How to Partition Your Data

From Jonathan Gardner's Tech Wiki
Jump to: navigation, search

There are really two ways to try and partition your data:

  1. Get a better database, something that can do replication. I don't like this recommendation because it makes the entire system more complicated. Replication is hard, and doing it right is really, really hard. Better to avoid it if you can.
  2. Design your data in a way that it can be easily partitioned by the application. This is much better. Not only does your data design become a lot simpler, but you are building in resilience to failures in your app. Bonus points if you find a way to organize your data without any partitioning at all.

How do you make partitionable data? Basically, you "dumb down" your data.

  1. Stop using foreign key constraints.
  2. Better yet, stop using constraints in general, except NULL/NOT NULL.
  3. Stop relying so much on UNIQUE. You can use it for your PRIMARY KEYs, but nothing else.
  4. Move your primary keys all to a single value. If you have some other key, that's nice, but don't count on it.

Now that you have all your data as above, you can start partitioning it. What you do is get several databases running in parallel, each with the same schema. You'll spread the data in each table among the different databases. That is, some records will go in one and some in another.

How do you decide which database a row goes into? Well, that's tough. Usually, you can break it down to a single key on one of the tables. For instance, something like CUSTOMER_ID. Then, you just stick all the data connected to that one row in the same database. So all the purchases for that customer, all the orders, all the settings, all the history, go into the same database, while other customers go into other databases.

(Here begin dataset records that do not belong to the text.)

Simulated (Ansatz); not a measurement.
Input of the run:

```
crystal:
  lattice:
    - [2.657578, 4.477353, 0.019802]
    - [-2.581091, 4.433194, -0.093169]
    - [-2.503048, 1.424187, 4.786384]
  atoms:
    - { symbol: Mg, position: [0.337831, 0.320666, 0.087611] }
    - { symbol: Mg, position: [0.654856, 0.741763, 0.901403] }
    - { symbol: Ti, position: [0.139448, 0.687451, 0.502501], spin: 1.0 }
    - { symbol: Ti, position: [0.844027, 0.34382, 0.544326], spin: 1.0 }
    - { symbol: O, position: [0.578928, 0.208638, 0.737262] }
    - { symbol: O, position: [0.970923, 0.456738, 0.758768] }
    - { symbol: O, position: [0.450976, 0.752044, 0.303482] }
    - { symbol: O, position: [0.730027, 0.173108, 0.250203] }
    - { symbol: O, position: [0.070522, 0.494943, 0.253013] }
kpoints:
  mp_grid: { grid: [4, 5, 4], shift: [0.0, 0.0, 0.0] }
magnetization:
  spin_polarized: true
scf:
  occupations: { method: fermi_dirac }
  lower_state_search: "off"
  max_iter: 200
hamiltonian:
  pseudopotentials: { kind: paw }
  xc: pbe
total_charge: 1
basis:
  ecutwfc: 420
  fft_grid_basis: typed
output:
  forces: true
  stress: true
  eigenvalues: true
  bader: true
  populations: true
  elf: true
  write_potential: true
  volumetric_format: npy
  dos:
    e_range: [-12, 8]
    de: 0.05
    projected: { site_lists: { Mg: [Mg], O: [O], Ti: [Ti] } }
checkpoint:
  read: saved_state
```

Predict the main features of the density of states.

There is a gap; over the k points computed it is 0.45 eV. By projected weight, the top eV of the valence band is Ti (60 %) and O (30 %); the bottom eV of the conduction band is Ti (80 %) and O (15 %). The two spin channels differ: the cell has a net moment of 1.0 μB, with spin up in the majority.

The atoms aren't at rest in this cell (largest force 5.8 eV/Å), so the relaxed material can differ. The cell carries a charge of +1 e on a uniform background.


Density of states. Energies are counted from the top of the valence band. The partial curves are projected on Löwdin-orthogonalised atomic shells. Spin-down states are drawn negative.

Make sense? Sounds simple? It isn't. As you add more databases, the chance that one will not be working increases. Eventually, you'll need failover. This isn't bad. It's actually good, because if you have failover working (that is, if you can't find the data in one database, look in the next one), then you can repartition.

What do I mean by this? Well, when you repartition, you are adding new, clean databases with no data. Now all the customers have to be instantly transported to a different database. Obviously, this can't happen all at once. So what do you do? Well, you look first for the data where it should be, and then where it should have used to be. That's kind of like a failover.

In the end, you are basically building a replication/failover/partitioning system using databases as the building block, rather than using a replication/failover/partitioning database. Since your data needs aren't as generic as what databases can provide, that's fine. Your system may actually be better, faster, and cheaper to run.

I've given some very broad pointers. The devil is in the details. Depending on your data model, you will find some pretty good answers out there or in your head.

Your system is going to look like, in the end:

client -> service -> data abstraction system -> fleet of databases

Good luck. If you can do this successfully, you deserve to be making more than $100k a year, by the way.